BACKGROUND:The introduction of the landfill levy in 2002 drove the illegal dumping trade into the North
THE ILLEGAL dumping of about one-quarter of a million tonnes of waste from the Republic in Northern Ireland, which now must be reclaimed by the Government at huge cost, is believed to have occurred from 2002 to 2004.
The catalyst for the illegal cross-Border trade was undoubtedly the introduction of the landfill levy by the Government in June 2002.
The levy, set initially at €15 a tonne, resulted in a steady increase in the gate fees charged by legal landfill operators in the south.
By 2004, average landfill charges across the State had exceeded €200 a tonne, compared to the equivalent of about €50 a tonne in the North.
The Government had long been aware of the illegal export of waste. Under EU rules, municipal waste cannot be sent outside the country for disposal, yet successive Environmental Protection Agency (EPA) reports had shown that hundreds of thousands of waste went “missing” each year, in that they were known to have been generated, but not disposed of, within the State.
The embarrassing revelation in early 2004 that 10,000 tonnes of waste from 13 different counties in the Republic had been dumped in just six months at one landfill site in Tyrone, and the impending threat of heavy EU fines, focused the authorities on both sides of the Border to crack down.
Two sites, one at Slattinagh, Co Fermanagh, and the other at Trillick, Co Tyrone, containing between them 14,000 tonnes of waste, will be the first to the excavated. Waste from the sites will be brought to Ballynacarrick landfill, Co Donegal, and remedial works will then take place.
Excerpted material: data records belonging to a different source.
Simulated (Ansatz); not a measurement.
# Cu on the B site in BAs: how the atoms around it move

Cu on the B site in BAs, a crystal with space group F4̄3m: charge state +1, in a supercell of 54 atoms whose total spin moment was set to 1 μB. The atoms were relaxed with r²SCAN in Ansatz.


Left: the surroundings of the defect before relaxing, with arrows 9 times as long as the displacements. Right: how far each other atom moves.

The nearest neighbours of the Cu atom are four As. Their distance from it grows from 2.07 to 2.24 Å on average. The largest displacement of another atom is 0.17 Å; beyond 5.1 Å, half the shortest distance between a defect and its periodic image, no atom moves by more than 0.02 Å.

Minister for the Environment John Gormley has described the problem as a “legacy issue” and said he believed that large-scale cross-Border dumping was no longer taking place.
Criminal gangs from both sides of the Border were believed to have been involved in the lucrative illegal waste trade, which legitimate waste operators estimate made multimillionaires of several rogue traders. The Northern Ireland authorities also identified illegal cross-Border dumping as a prime source of revenue for paramilitary groups.
However, prosecutions for illegal dumping have focused on the landowners who have allowed dumping on their land. This is because they are easier to identify than the dumpers. So far, four landowners have been imprisoned and fines of about £800,000 (€965,000) have been handed down. As the landowners fined have all been in the North, the fines remain in that jurisdiction, and it appears the Government will have little chance of recouping the estimated €36 million it will have to spend repatriating the waste through fines. However, all the waste removed from the 20 sites across the North will be examined in an attempt to establish its origins.
Mr Gormley says he hopes that prosecutions could be brought against illegal operators in the Republic on the basis of this evidence.